Certain other confusions come from the joyous conflatings of a natural-born storyteller. For instance, the description of how I worked on Catch-22 –the manuscript endlessly retyped, looking like a jigsaw puzzle as I “labored over it, bits and pieces of it taped to every available surface” of my office–is a memory of some other ghastly editorial proceeding; working with Joe Heller has always been the calm collaboration of a team of amused specialists–no dramatic interventions required. As Mr. Korda relates, a novel that he and I worked on together–Dariel Telfer’s notorious The Caretakers –did require the most radical kind of intervention, tape and all. Dariel, by the way–a nice, middle-aged lady from Colorado–thanked us for our efforts with a crate of celery, a publishing first (and last), I believe.
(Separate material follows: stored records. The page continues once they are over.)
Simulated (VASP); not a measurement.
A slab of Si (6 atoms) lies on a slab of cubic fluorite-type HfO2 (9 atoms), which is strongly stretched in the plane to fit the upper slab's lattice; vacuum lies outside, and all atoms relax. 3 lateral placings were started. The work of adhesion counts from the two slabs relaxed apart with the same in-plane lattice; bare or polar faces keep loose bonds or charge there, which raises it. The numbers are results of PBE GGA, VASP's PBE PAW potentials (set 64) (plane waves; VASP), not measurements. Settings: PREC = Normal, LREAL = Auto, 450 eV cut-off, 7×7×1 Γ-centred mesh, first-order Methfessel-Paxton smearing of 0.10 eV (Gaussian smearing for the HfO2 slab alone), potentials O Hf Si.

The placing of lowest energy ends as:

The important things Mr. Korda gets right. His take on the changing nature of publishing is shrewd and accurate, as he charts its progress from a relatively genteel occupation run by well-meaning men (never women) who loved books, through the ludicrous limo-and-private-chef days of the 70’s and 80’s, to today’s synergy-driven reign of the technocrats. And he is fascinating on Richard Snyder’s Ahab-like determination to see Simon & Schuster outgrow Random House, which after a series of corporate deals led to his summary dismissal. You might think this was material for a Greek tragedy–remember hubris?–but instead Mr. Korda makes us understand how this famously difficult man could command loyalty, respect and even affection.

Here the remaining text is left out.